For some time, I thought I should avoid my close friends for this project, determining that something is lost when the documenter and subject have a relationship that won’t be translated to the viewer. I violated that rule with this installment, big time. But hell, why should I stick to it? I surround myself with profoundly talented and ever-interesting people—exactly the type of people that you would want to see on this project. Caroline Klibanoff is one of my best friends and a perfect subject for Abditum.
She is the ideal artist; she can just as easily extract inspiration from the scrolls of history as she can from a passing comment in the street. She once told me, in reference to her song ‘Vices, ’ “Yeah this lady next to me took a big puff of her cigarette and I just wrote this song on the spot.” She has a deep understanding of the social and artistic implications of music, taking explicit cues from the narrative style of Bob Dylan and injecting her own hint of southern twang and emotionalism.

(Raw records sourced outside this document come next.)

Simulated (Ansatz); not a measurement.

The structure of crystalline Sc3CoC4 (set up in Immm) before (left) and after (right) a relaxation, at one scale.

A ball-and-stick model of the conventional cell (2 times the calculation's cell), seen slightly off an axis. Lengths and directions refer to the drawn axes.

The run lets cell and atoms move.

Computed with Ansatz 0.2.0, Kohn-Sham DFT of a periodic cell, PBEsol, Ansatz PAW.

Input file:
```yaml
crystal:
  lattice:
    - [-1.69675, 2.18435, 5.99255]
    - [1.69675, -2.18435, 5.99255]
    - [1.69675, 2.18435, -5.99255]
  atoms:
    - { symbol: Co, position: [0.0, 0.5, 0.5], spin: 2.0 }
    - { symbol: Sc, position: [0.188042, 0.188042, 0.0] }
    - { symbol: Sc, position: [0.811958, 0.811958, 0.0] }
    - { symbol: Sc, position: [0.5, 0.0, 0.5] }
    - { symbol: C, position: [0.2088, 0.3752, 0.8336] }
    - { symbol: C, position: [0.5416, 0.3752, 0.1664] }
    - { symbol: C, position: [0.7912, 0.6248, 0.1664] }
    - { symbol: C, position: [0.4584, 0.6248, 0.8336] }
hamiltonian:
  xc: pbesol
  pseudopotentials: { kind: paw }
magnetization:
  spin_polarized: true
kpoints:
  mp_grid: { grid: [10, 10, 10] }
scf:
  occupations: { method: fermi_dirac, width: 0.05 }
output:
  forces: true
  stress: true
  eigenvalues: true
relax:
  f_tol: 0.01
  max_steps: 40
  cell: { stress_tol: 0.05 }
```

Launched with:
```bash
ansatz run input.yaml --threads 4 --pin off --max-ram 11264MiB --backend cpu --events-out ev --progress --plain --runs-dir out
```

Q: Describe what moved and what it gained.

I came into her room to find her frantically brushing crumbs off her desk and throwing clothes into hampers. It is the cluttered room of an artist: cramped, overbearing, and decorated with her favorite inspirations. You’ll see little notes written everywhere, a thought, a line, a poem. If you click through her computer you’ll find drafts and drafts of half-finished songs. Caroline writes all the words to her songs first and worries about the rest later. Her emphasis on a lyrical nucleus is evident almost immediately.
In classic Carolinean fashion, I quote from The Counterlife: “…if you’re written about, if you’re turned into a character in a book, unless it is really crushingly derogatory, the very fact of being focused on like that is somehow curiously romanticizing. He certainly exaggerated my beauty.” If you ask Caroline about this video, she’ll say I made her look cooler than she really is. Anyone that knows her will know that’s not true.